The Ugandan parliament is considering a new tobacco control bill that would put strict limits on tobacco marketing and consumption. The measure is popular with health professionals, but the tobacco industry is up in arms, with small-scale tobacco farmers saying the bill will drive them out of business.
In Ahamed Mugisa's drying shed outside Kikoboza, in the lush fields of Western Uganda, rows of brown, crinkled tobacco leaves whisper and rustle as he makes room for a fresh crop.
Mugisa has been growing tobacco for seven years, ever since his student days.
Thanks to tobacco, he said, he paid for his own education, married a wife, bought a motorbike and a cow, and now sends his two children to school.
He also grows cabbage, but he said tobacco is his best crop because it enjoys a ready market and a stable price. This, he said, lets farmers like him plan for the future.
Regulating cash crop
But for Ugandan tobacco farmers, the future is less certain than they thought. The Tobacco Control Bill currently before parliament proposes strict limits on marketing and consumption, banning smoking in and around public buildings. It also prohibits advertising tobacco products, or even displaying cigarettes in shops.
Several neighboring countries have similar laws. Member of Parliament [MP] Chris Baryomunsi, the author of the bill, said these measures are in no way extreme.
"The bill is not intended to ban the growing of tobacco. The bill does not ban smoking. The bill does not curtail the operations of the tobacco industry. But rather, it puts in place a framework for regulation," he said.
The tobacco industry, however, is up in arms. Among those protesting in front of parliament are small-scale farmers, who argue that the bill would destroy their livelihoods.
Baryomunsi said it is big tobacco companies who are behind the protests.
"The tobacco industry, whenever this kind of legislation is initiated, they usually fight back to undermine the process," he said. "One way they do it is to incite the farmers and give them misleading information for the farmers to think that the bill is against them. This is what has happened in Uganda."
But Fred Asaba, a tobacco farmer who works with Mugisa, insisted their concerns are real.
If the bill passes, Asaba argued, it will decrease demand for tobacco, which will drive down the price of the raw leaves. He said at the end of the day, it is the small farmers who will suffer.
Although it is a popular crop in his area, Moses Byenkya of the Hoima District Farmers' Association takes a different view of tobacco.
"It's not good. It's labor-intensive -- it takes actually 90 percent of your time, which means you will have problems with food for home consumption. Worst of all, after selling tobacco you go to start buying food using the money that you have from tobacco. You have to go and buy from those people who grow food," said Byenkya.
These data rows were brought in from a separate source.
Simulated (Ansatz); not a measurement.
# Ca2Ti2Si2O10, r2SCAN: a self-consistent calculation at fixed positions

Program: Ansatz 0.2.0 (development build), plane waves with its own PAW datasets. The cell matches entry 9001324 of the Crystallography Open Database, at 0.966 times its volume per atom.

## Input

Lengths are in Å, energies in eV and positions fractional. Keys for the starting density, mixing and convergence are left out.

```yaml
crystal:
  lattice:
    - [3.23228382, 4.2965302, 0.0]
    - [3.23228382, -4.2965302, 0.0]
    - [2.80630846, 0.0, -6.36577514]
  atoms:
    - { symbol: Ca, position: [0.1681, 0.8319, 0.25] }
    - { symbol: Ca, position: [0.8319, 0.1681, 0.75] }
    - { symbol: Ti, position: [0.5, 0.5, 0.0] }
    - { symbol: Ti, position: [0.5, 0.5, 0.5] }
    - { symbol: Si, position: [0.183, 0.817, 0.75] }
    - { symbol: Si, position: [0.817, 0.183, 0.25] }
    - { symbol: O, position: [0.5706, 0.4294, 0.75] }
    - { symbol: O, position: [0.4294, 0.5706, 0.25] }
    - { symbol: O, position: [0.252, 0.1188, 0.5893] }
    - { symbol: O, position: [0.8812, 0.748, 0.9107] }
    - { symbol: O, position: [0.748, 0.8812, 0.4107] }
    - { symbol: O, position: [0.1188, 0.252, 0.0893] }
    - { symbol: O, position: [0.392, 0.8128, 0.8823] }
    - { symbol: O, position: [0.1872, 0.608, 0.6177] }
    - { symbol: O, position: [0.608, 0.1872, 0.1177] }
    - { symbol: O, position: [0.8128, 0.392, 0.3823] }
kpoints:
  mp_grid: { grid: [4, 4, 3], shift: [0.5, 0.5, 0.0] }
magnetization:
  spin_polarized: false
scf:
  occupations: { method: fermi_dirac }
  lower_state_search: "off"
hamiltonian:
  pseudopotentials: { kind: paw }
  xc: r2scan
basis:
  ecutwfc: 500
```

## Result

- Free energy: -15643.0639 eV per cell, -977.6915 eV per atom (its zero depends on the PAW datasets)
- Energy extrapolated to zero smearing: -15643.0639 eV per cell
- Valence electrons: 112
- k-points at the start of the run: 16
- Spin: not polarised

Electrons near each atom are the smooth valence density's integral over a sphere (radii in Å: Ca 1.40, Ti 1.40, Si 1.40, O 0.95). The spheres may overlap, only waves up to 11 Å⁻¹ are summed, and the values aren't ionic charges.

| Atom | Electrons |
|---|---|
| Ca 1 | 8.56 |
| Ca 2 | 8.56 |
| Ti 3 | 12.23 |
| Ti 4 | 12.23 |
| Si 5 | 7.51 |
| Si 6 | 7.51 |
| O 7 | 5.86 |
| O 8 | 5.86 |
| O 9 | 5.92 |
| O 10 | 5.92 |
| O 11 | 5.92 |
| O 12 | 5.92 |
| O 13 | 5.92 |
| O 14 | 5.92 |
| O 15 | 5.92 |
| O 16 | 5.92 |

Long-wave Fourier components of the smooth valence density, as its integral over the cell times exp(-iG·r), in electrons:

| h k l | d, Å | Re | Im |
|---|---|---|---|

Many farmers, he said, are lured into growing tobacco by the incentives offered by companies, including agricultural inputs and high-interest loans. He said if the bill passes, it might encourage farmers to look for alternatives that would ultimately benefit them more.
Even Mugisa knows there is a dark side to his bright-leafed crop.
The drying leaves make him cough, he said, enough so that he will not let his children near the tobacco. He also knows that smoking can eventually kill.
But if it becomes impossible to sell his crinkled brown leaves, he added, the government should find another cash crop to take its place.